Iranian President Mahmoud Ahmadinejad addresses Iran “Nuclear Day” gathering. EPA/Press TV

Talk of a possible Israeli strike on Iran’s nuclear facilities has re-ignited debate over the right of self-defence under international law.

Some academics, including Anthony D'Amato and [Alan Dershowitz](link text here](, have claimed that an attack on Iran would be a permissible act of self-defence. Others, such as Kevin Jon Heller, argue that such action would be a clear breach of international law.

So, who is correct? Would military action against Iran be legal or illegal?

Under international law there are only two grounds on which an attack against Iran could be legally justified. The first is if the United Nations Security Council were to authorise collective military action under article 42 of the UN Charter. This is highly unlikely given long-standing divisions between Security Council members over how to deal with Iran.

The second, more controversial basis is self-defence. A country’s right to defend itself against an actual armed attack is explicitly provided for by article 51 of the Charter and also exists in customary international law.

But the more difficult issue - which arises in the Iran situation - is whether unilateral military action can be taken before an armed attack occurs. In other words, can a country use force to defend itself against a threatened attack?

An Iranian S-200 air defence missle being tested on exercises near Tehran. EPA

Common sense suggests the answer should be yes. A country should not be forced to absorb the first blow before being permitted to defend itself. However, there is also a need to guard against the potential for such a right to be abused. An open-ended licence to use force against any perceived threat could give rise to aggression under the guise of self-defence.

Anticipatory self-defence against imminent attack

To balance these competing needs international law recognises a right of anticipatory self-defence against the threat of imminent attack. This has its origins in the famous 1837 Caroline incident, where Britain and the United States agreed that self-defence could be exercised only if there was “instant, overwhelming” necessity, “leaving no moment of deliberation”. Although anticipatory self-defence is not accepted by all countries today, recent UN reports have recognised that contemporary international law permits such action.
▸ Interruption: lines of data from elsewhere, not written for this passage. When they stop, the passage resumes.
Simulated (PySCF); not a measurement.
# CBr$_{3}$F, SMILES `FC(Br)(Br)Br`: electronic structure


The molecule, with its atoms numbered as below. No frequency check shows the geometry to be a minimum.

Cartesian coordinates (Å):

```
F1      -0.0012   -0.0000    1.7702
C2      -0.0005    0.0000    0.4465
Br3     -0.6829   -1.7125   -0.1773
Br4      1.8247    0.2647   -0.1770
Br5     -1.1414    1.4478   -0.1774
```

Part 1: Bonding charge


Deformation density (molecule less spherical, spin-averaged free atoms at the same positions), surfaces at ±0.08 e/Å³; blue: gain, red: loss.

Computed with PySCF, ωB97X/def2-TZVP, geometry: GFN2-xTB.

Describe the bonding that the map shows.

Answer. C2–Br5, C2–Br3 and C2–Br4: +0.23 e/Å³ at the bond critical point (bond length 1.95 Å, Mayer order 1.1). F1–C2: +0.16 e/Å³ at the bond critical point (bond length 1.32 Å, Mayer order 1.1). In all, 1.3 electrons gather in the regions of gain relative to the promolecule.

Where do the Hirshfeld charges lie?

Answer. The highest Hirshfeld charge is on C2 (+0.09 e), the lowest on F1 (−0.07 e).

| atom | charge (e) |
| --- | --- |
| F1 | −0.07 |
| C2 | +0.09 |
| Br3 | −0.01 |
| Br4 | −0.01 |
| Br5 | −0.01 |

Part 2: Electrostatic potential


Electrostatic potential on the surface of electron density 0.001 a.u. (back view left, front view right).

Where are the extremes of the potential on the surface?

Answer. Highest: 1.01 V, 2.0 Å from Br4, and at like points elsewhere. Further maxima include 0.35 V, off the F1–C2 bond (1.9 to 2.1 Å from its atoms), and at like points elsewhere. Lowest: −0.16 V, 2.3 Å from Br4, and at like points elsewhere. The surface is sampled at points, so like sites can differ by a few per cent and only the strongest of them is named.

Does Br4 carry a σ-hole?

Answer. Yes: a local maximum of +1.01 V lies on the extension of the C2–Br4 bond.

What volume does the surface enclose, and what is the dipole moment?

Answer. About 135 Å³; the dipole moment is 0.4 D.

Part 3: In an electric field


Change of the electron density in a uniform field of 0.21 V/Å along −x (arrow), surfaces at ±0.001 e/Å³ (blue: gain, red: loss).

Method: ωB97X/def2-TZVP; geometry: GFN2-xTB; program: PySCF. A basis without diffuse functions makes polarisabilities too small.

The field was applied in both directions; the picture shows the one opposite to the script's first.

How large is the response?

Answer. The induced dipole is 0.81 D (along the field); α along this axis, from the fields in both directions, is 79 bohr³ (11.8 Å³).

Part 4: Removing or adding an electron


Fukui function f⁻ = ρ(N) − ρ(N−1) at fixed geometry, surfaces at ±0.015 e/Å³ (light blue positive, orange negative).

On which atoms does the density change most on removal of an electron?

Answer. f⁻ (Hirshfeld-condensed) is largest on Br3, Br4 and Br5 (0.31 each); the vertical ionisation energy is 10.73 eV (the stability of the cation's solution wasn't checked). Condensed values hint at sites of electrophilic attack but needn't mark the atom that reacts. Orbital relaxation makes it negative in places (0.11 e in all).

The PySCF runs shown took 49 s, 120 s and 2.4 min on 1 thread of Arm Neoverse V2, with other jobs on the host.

So, is there a threat of imminent attack from Iran that would permit anticipatory self-defence? The short answer is no.

Given its nuclear ambitions and inflammatory rhetoric against Israel, Iran may well pose a threat. But no country - not even Israel or the United States - has claimed that an attack by Iran is imminent. Therefore, as things currently stand, a right to use unilateral force in anticipatory self-defence is not available.

Preemptive self-defence against remote threats

Supporters of a strike against Iran argue that action is needed to prevent Tehran from acquiring nuclear weapons capabilities which might be used at some point in the future. This echoes claims of a right of preemptive self-defence made by the Bush administration in its 2002 National Security Strategy.

However, the so-called Bush Doctrine’s attempt to “adapt the concept of imminent threat to the capabilities and objectives of today’s adversaries” received virtually no support from other countries. As a result, the US and its allies decided not to use preemptive self-defence as their main legal justification for the 2003 Iraq war.

Israeli jets like this will be used in any attack on Iran’s nuclear facilities. EPA/Neil Cohen

Israel has twice taken preemptive action in the past. Its destruction of Iraq’s Osirak reactor in 1981 was roundly condemned by other countries, including the United States.

More recently, a 2007 Israeli air-strike on a secret Syrian nuclear facility attracted surprisingly little international criticism. However, this was a covert operation for which Israel has never officially admitted responsibility. Therefore, it cannot be considered a precedent for the legality of preemptive self-defence.

From a political perspective, preemptive strikes against nuclear facilities might attract less criticism today than in the past. But the notion of preemptive self-defence against remote threats has no basis in current international law.

Unpersuasive arguments by D'Amato and Dershowitz

D'Amato and Dershowitz try to side-step the issue of preemptive self-defence by shifting the focus from the threat of future attack to past and present Iranian conduct. D'Amato claims that because Iran’s verbal threats against Israel are a breach of article 2 of the Charter - which prohibits the “threat or use of force” - an attack on Iran would not violate international law. He argues that by “taking the initiative to block” Iran’s nuclear ambitions, Israel or the US would “be preserving international law for future generations”.

However, D'Amato is on shaky legal ground here. Individual countries do not have a right to use force on behalf of the international community, unless that action is authorised by the Security Council. Verbal threats may well be a violation of article 2(4) but they do not trigger the right of self-defence. Instead, article 51 requires an actual or imminent armed attack as a prerequisite to self-defence.

Dershowitz’s argument goes a step further than D'Amato’s. He claims that Iran has already committed an armed attack against Israel through violence carried out by Hezbollah and Hamas, militant groups which Tehran supports. Thus, for Dershowitz, Israeli military action against Iran should be considered an exercise of “reactive” self-defence, rather than a preemptive strike.

As Heller points out, there are two problems here. First, it is unlikely that Iranian links to Hezbollah and Hamas are sufficiently close to satisfy the legal standard of “effective control”. Therefore, Iran would not be deemed legally responsible for an armed attack carried out by one of those groups.

The second problem is that an Israeli military strike against Iran’s nuclear facilities could hardly be considered a necessary and proportional response to an attack emanating from a different source - Hezbollah or Hamas - at a different geographical location. Dershowitz’s attempt to link two distinct security issues is, therefore, unpersuasive.

The Iranian nuclear issue is a serious concern for the international community. From a political perspective there may now be greater tolerance of preemptive action. But from an international law standpoint, a unilateral military strike against Iran would be illegal.